Parallel movements to punk – Bill Direen on the generation that preceded punk in New Zealand
There was a second group of older citizens, who were in their creative minded teens in the seventies before punk hit, who could be considered separately. I was such a one, and intersected with some of these, in the late seventies and early eighties. There was a significant difference of approach in their music, compared to groups and individuals immediately influenced by punk/new wave. And yet, in a way, we shared a sort of “ethos”.
The group included George Henderson and Brent Hayward, Richard Sedger (And Band), Bill Vosberg (Perfect Strangers), Peter Stapleton and Steve Cogle, perhaps Hamish Kilgour, and even some other groups.

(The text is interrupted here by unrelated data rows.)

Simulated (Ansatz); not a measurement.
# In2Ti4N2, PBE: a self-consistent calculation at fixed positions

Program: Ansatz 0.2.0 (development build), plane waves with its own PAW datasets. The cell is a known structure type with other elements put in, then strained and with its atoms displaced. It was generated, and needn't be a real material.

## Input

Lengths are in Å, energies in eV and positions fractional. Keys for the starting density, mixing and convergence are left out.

Have you ever heard of The Amps, who had a residency at Chez Paree in Marjoribanks St Wellington around 1977 to 1978? Kevin Hawkins, I’m not sure where he entered the story, perhaps he is the later generation. I didn't see him (but such a great guitarist) until Shoes This High in 1980.
I met Grant McDonagh in 1978 or 1979 in Christchurch. Grant has a real story to tell of the 1970s, and was already into the Guy Debord origins of punk theory.
This group needs to be again divided into sub-groups. I think there might be as many sub-groups as individuals or musical groups involved. Grant was really into the political side of it, but all were seeking a solution of some kind, perhaps through following and trusting the artistic intuitions, perhaps through avant-gardism (shock tactics, opposing things wildly, in order to turn the earth over, to disrupt, to unsettle, and allow new life to shoot). And finally through the more narcissistic indulgence in drugs, where the individual subsides into a solipsism, which can, nevertheless, produce great art.
I have ended up deciding that the small thing I have to offer people is a few books and songs.
Education is important, too, and you can’t deny that all of these people were pretty well educated and would continue to educate themselves come hell or high water. We do not have ideas, nor create art or books or music on our intuitions. It comes from wide listening, reading, technical management and a lot hard cold thinking.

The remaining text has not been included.